LaTeX + Git: Bibliography

Sure. Its almost what I do.

In answer to sub Q1: this is an excellent idea (even if I do say so myself)

In answer to sub Q2: ...

Put the .bib in your Local texmftree

What you would like is a local texmf tree, which in in one git repo. A local texmf tree is for putting various package-like-artifacts, that are not proper packages managed through your package manager (e.g. Miktex in windows).

The local texmf tree means that you never have to use absolute, or even relative paths for your bibliography. Its also very useful as many conferences and journals distribute their own templates and styles not through CTAN, but just as .sty and .bst files.

How to setup a local tex tree is beyond the scope of this answer but it isn't hard. See the following questions:

  • Create a local texmf tree in MiKTeX (Windows)
  • Create a local texmf tree in Ubuntu (TexLive)

Once you have created that tree, add it to git. Put your master.bib file in localtexmf\bibtex\bib\master_bibliography\master.bib. (I also have my JabRef XML setting in this directory, and a .tex file to make an annotated bibliography)

Then when you go to work in a project you just add \bibliography{master} and it will find it. Better than an absolute or a relative path.

Then when ever you work on a new computer check out the repo from git, and tell your tex distribution to know about the local texmf tree.

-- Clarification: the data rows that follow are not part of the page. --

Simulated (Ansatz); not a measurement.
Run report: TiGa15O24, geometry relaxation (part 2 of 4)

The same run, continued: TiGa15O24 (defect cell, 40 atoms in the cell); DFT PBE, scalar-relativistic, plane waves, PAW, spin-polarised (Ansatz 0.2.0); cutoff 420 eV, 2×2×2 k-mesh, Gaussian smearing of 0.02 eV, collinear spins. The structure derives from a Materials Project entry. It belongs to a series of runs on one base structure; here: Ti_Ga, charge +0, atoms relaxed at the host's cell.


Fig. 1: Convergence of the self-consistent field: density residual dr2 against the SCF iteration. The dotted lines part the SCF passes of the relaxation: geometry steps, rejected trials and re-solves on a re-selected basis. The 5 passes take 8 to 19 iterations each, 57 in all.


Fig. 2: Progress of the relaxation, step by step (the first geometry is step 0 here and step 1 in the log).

Put the Local texmf tree in Git

Now where to put it.

One repo for all work, including the texmftree

I just have one git rep for all my PhD work, with a bunch of folders. Its not a great system, but it is simple. So my texmf tree is in phd\Resources\tools\localtexmf\. Where as my papers are in phd\documents_prepared\Journal Papers\PaperName. My experimental prototypes are in \phd\prototypes\ProjectName. Often I'll have the prototype dump out its data into a CSV, into the a data folder within the Paper folder, then I can produce plots with PGFPlots. (its taken a while for my tex foo to reach that level, but now that it has, it is good)

That's easy and simple. and since it is all on repo, you don't need to worry about committing multiple times.

Keep a git repo for your current work, and a separate for the texmf tree

This is not too complex. There is no need to nest one in the other, as you are not using relative paths or anything (There is also no need not to; see next section). So that is fine. You just need to remember to commit and pull both. You could script that.

Use Git sub-modules to nest them

You can have git repos in git repos. This is a sub-module (Documentation) . I don't particularly see the advantage, except that it does mean someone can just checkout your paper repo, and have it pull the texmf tree git repo as a submodule.

The disadvantage is now you have 1 texmf tree per paper repo, locally. But still only one in git. But keeping them both synced when you are working on multiple projects seems unfun.

git sub-modules don't work the way you might think they do; and for this I don't like them. They might not the least intuitive thing in git, but that is a very competitive playing field (:-P). This post goes into some details. I suggest doing a bit of research before doing this.


P.S. You can use the Bibtex Annote field to store annotations. If you are using a tool like Jabref, that helps to search and index and generally GUI your .bib file, you may need to enable Annote on all Bibentry types.


I use the approach detailed in http://andrius.velykis.lt/2012/06/master-bibtex-file-git-submodules/ for my own work.

So I have one repository "bib" that contains my BibTeX files. For this repository, I also have a private remote at BitBucket for convenience and portability.

In each of my papers and thesis, I use git submodule add <bitbucket-URL> biblio to make a submodule directory with my document. In you document you can then just specify to use the BIB files in that directory.

Typically, I try to only edit my main BIB repository (that's the only one that is loaded within JabRef for me), push those changes to bitbucket and then pull in the changes from within each document repository. However, in some cases I just want to change e.g. how the authors are formatted, don't show URLs in the bibliography for a paper, ... The proper way is to tinker with BST files and the like, but in the heat of the moment it's often a lot faster to just tweak the "biblio" module of a paper.

I think there are a few advantages to this general approach:

  • your bibliography is versioned, so you can easily track what exact version of a BIB file you used,
  • you can transfer changes from your main "bib" repository to each document, or the other way around,
  • you can tweak the bibliography that are specific to one document and not push them back to the main repository,
  • everything can be done using relative paths, so, it is portable across computers, users, OSes, ...

But also some disadvantages:

  • When you add many references, you end up pushing and pulling quite often: push from the main one, pull in the document.
  • Git submodules make your document repository – and how to work with it – more complicated. So you should already feel comfortable with git before you use this a workflow.

Remark about network access While my approach normally relies on bitbucket, I also like to add another remote in the submodule. That extra remote points to the location of my main bibliography repository. This allows me to also push/pull to the main repository when I don't have network access. That extra remote might not migrate well across computers (due to different file paths), but since it's just there "in case of no network", I don't mind it too much.

Remark about submodule In the git world there has been a long-standing discussion whether submodule is a good thing or not. The alternative is to use git subtree, I don't use it, but I suppose the concept of this workflow can be adapted to use subtree instead of submodule.